Media

Editor vs. Algorithm: Why the Future of Media Needs Both

By Amanda Walgrove June 23rd, 2015

Last week, Fortune journalist Matthew Ingram asked an interesting question: “Would you rather have Apple’s human editors filtering your news or Facebook’s algorithms?”

With Apple hiring human editors for its News app and Facebook’s Instant Articles running in the almost entirely automated News Feed, this debate of editor versus algorithm has perhaps never been more pertinent.

But here’s a solution that may be simpler than it seems: We need both.

While it’s fun to pit minds and machines against each other, the future of media isn’t going to be dominated by companies that choose one over the other—it’s going to be driven by those that combine the efforts of editors and algorithms to anticipate reader demand and deliver to a unique audience.

But why? There’s no shortage of arguments for either side, so let’s lay out some generally agreed-upon facts.

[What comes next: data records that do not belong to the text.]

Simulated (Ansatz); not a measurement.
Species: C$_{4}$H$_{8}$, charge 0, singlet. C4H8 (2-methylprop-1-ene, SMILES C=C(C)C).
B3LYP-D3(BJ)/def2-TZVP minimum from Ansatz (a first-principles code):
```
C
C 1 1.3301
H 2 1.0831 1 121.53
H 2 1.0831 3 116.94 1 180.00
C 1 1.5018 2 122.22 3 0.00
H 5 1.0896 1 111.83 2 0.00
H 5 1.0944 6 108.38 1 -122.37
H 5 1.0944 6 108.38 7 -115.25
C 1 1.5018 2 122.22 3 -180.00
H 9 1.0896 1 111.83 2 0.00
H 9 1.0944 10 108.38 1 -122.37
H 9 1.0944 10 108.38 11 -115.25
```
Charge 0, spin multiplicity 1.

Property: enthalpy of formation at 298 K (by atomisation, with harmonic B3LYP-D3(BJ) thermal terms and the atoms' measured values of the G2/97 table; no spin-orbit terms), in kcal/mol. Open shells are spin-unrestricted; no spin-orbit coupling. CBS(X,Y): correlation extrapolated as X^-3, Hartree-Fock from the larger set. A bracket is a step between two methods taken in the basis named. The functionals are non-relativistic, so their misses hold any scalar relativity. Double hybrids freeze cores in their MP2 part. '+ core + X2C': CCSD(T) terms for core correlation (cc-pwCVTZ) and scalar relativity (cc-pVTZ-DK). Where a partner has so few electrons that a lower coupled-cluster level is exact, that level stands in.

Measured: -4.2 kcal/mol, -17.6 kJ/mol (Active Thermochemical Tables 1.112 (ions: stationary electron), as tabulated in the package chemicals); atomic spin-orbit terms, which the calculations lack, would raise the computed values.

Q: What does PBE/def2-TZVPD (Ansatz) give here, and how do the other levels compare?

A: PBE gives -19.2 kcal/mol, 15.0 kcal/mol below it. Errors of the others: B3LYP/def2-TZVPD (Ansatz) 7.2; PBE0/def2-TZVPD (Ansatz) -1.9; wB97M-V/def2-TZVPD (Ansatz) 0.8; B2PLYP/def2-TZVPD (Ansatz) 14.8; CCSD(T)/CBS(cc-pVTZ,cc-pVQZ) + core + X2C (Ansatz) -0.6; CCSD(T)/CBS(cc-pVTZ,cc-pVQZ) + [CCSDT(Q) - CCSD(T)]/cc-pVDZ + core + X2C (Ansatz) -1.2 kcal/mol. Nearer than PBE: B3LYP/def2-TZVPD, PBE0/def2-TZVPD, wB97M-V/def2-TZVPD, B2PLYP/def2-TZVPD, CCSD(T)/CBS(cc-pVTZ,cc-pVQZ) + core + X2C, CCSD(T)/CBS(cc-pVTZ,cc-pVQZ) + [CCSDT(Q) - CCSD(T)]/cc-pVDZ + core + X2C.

Algorithms and data sets can provide editorial operations information they otherwise would never have, such as pinpointing which topics are bringing in traffic, when readers are tuning in, and what devices people are reading on.

Meanwhile, humans can anticipate big stories and empathize with the reader. After all, the human editor is a reader, one who responds emotionally to each story. Computers may digest information quicker, but they’re just scanning, not feeling. It’s also important not to forget that algorithms are only as efficient as the humans that create them—and are therefore prone to just as many biases and mistakes.

For these reasons, companies are mostly lauded for bringing in humans to curate their news platforms, like when Snapchat hired a CNN politics editor to serve as its head of news.

Still, we can’t throw the algorithm out with the bathwater.

Choosing humans alone to curate the news would be a big step backwards for journalism. As Matthew Yglesias wrote for Vox, “If it had actually been possible back in the day to algorithmically determine what choice of cover story was most likely to get subscribers to engage with newsstand readers to buy it, isn’t that what editors would have picked?”

Most likely, they would have. We can’t shun the progress we’ve made with data; we just have to learn how to use it best, and when humans need to intervene.

Upworthy’s recent traffic plummet, for example, teaches us a lesson on what happens when a publisher leans too hard on algorithmic magic. Editors gamed Facebook’s algorithm by packaging preexisting YouTube videos with clickbait headlines and sharing them on the social site. Facebook’s editors caught on and adjusted its algorithm to penalize sites that use clickbait, causing a dip in Upworthy’s traffic.

As entrepreneur Jason Calacanis put it, in order to succeed, we need “John Henry and the steam hammer versus the steam hammer alone.” For Upworthy, it’d grown to rely too much on a steam hammer that, in the end, it didn’t even own.

Perhaps the best example of a site that combines human editors and algorithms is Gabe Rivera’s tech news aggregator, Techmeme. Its content was curated by algorithms for three years until Rivera hired veteran tech reporter Megan McCarthy in 2008. The algorithm continued to run, with headlines moving up on the page if a blogger linked to it. McCarthy just trimmed the fat for readers.

Rivera wrote in his announcement: “Though the implicit edits conveyed via algorithm outnumber the explicit edits perhaps by 1000 to 1 or more, the impact of the human editor is nonetheless pronounced.” With an eye on Techmeme’s site, McCarthy could eliminate obsolete stories more quickly and push up potentially breaking stories before the computer even caught them.

More recently, LinkedIn started to use a multi-tiered editing system for its Pulse app. As Wired reports, human editors curate the big headlines each day and select specific stories for users based on their industries. Meanwhile, an algorithm takes into account users’ connections and company affiliations to deliver relevant news.

LinkedIn even goes so far as to tell readers who or what is curating their story. Above each piece of content, users might see “Editor’s pick,” “Trending in Internet industry,” or “Popular among employees of LinkedIn.”

As for Apple, it clearly doesn’t want to just rely on algorithms for its News app. The Apple News Editor job posting states: “[The candidate] will have great instincts for breaking news, but be equally able to recognize original, compelling stories unlikely to be identified by algorithms.” Still, Apple’s News app announcement made it clear that algorithmic software has a major part to play in its upcoming app: “The more you interact with News, the more it learns about you. As a result, the app will be able to create a personalized feed of curated articles based on your interests.”

This killer combo of human editors and data-driven news feeds is the natural evolution of media creation and curation. When you consider the fact that many of these human editors are increasingly millennials who have come to treat computers as extensions of their own brains, this isn’t too surprising. Leading tech companies that understand this are already building hybrid newsrooms to blow past competitors and appeal to new readership.

So hire your John Henrys, build your steam hammer, and start making noise.